Ed Fox, a former fellow contributor to this site, has made a real find, as reported yesterday by Gary Welsh on Advance Indiana: None other than arch-conservative, strict-constructionist Robert Bork, unsuccessful Reagan nominee to the U.S. Supreme Court, said, in effect, that the second sentence of SJR-7 is "poorly drafted", and doesn't do what Senator Hershman claims for it. More on that below but let me set the stage for you:
About this time last year I was casually looking at the second sentence of SJR-7 and wondering how it compared to the Federal Marriage Amendment?", which I had followed since about 2003 but needed a refresher on the exact text. So I looked it up and saw something that looked similar, but with some words deleted and a substitution made. Funny, I mused; I could have sworn I saw something much closer to SJR-7. So I searched further, and then it hit me: Senator Hershman and his colleagues had lifted SJR-7 from the ORIGINAL Federal Marriage Amendment, and not the change. I asked myself, "Why"?

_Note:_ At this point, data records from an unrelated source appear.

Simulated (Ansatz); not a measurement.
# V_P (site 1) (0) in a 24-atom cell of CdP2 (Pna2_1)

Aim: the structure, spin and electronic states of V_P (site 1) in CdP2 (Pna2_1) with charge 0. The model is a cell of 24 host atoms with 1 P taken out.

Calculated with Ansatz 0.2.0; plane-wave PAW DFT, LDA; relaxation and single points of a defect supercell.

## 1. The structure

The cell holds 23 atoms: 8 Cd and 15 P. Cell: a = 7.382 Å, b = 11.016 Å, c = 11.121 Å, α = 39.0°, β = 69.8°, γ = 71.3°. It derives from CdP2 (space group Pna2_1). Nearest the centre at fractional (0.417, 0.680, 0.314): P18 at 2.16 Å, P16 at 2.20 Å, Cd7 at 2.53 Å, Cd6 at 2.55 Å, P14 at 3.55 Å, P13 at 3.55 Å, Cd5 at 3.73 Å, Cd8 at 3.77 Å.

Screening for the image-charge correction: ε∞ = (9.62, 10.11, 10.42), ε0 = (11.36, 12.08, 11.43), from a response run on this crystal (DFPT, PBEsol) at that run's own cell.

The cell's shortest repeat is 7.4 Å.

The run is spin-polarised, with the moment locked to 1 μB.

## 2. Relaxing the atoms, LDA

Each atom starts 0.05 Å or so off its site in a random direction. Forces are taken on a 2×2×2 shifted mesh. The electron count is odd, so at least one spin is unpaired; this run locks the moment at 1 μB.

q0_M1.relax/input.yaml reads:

When I looked even further, I found that Representative Marilyn Musgrave, joined by Senator Wayne Allard, had made the changes out of concern that the prior language could be readily misunderstood as prohibiting state legislatures from enacting civil unions and similar benefits. Since the purported intent had been to restrict only judicial decisions in this area, these changes were introduced. I began blogging on the subject, and recently opened the opponent's testimony before the House Rules Committee by highlighting it. It was, and remains obvious to me that the opposition (including three attorneys in addition to Eric Miller himself) didn't want to get anywhere near the subject, because in not picking up the change, it meant that just the opposite of what they were saying about legislative power didn't wash. You can compare the changed and unchanged texts of the FMA laid against SJR-7 here.
A few days ago Senator Hershman put out to the media and elsewhere a couple of "research papers" from out-of-state "marriage preservation think tanks". They meekly acknowledged that SJR-7 had its "seeds" in the FMA. But instead of being forthright and admitting it had come from the ORIGINAL version, one of them compared SJR-7's text to the CHANGED one, and then proceeded to say the differences were of no consequence. Not a peep about any changes, or more importantly, the clarifying reasons for them or why the Hershman decision not to incorporate them into SJR-7. The silence continued on those all-important questions. And it still has.
Then last night I opened Advance Indiana to see that Ed Fox has uncovered Robert Bork's testimony before the national House Judiciary Committee. I had previously known that Bork was a member of the committee (I believe the name was the "Arlington Group") that conceived the Federal Marriage Amendment. The Washington Post mentioned at the time that there was dissent in the group as to how far the FMA ought to go and how it should be worded. Notre Dame Law Professor Gerald V. Bradley, who Senator Hershman touted as having helped him write SJR-7, was also part of the FMA team. Now I think I know why he's not been around the Statehouse.
I refer you to Advance Indiana for a more complete Bork text and commentary, but among other things, Bork called the second sentence "poorly drafted", and also said that use of the word "construed", which SJR-7 proponents claim clearly is restricted to judges, had failed in its task.
So, as Gary points out,
....the gig is up. Either Senator Brant Hershman (R-Wheatfield) and the proponents of SJR-7 inadvertently copied the wrong version of the FMA making it applicable to "any state law", as well as the constitution, or they deliberately chose this version knowing full well it indeed does more than what they are telling Indiana lawmakers and the public.
I second that heartily. However it came about, SJR-7 was flawed from the beginning, and now we know that THE Chief Patron Judicial Saint of the Conservative Right, Robert Bork, has effectively pronounced it so. Will the silence be broken, or will Senator Hershman and his colleagues continue to try and ram through this measure for political advantage in the November 2008 elections, without regard for what a defective (and now disowned) bit of language will do to the people of Indiana?